I know there are many time-series questions on here but mine does not seem to comfortably fit with the given solutions. I am also new to Cassandra so I might be approaching this with the wrong mindset. Bear with me.
I am receiving search data in the form:
datetime_searched, term_used, product_found
and the query I would like to make:
Given a start-date and an end-date, return all term-product pairs that fall in that time window. Initially, the window will be a month long. This may (read: will) change.
For example, given the following data:
2013-11-20 00:00:00, "christmas", "decorated tree"
2014-12-01 20:00:00, "christmas", "wrapping paper"

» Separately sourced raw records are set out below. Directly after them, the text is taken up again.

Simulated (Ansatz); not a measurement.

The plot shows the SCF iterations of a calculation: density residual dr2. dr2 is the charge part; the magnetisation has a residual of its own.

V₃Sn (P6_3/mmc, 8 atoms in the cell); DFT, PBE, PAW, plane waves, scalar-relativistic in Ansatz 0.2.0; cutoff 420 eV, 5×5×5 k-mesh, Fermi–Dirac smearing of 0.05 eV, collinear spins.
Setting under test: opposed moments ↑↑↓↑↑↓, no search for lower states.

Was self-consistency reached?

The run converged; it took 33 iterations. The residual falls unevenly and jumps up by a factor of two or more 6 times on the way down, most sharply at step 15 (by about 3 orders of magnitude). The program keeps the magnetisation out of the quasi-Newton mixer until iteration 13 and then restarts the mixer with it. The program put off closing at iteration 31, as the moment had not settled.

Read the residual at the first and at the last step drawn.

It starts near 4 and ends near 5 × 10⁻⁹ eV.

2014-12-23 15:00:00, "christmas", "decorated tree" (duplicate term-product)
and a query for the time-range 2014-12-01 to 2015-01-01, I would like to be able to retrieve:
"christmas", "wrapping paper"
"christmas", "decorated tree"
My initial approach looked like most examples for time series data:
CREATE TABLE search_terms (
datetime_searched timestamp,
term_used text,
product_found text,
PRIMARY KEY (term_used, date_searched)
);
SELECT term_used, product_found
FROM search_terms
WHERE datetime_searched > [start]
AND datetime_searched < [end];
but this requires me to have secondary indexes and/or allow filtering, which seems to be something I should avoid if I'm only capturing a small percentage of the data being filtered.
My second idea was to create time buckets, but this solution seems to work only if I limit the query to the buckets. It also seems to create hotspots - in my initial case, a month-long hotspot. For example, for daily buckets:
CREATE TABLE search_terms_by_day (
datetime_searched timestamp,
day_searched timestamp,
term_used text,
product_found text,
PRIMARY KEY (day_searched)
);
SELECT term_used, product_found
FROM search_terms_by_day
WHERE day_searched=[my limited query's bucket];
So what are my options? Do I constrain my requests to the bucket size, possibly creating many CFs with different bucket sizes, all while creating hotspots; am I forced to use secondary indexes; or is there another option I am unaware of?
Thanks in advance.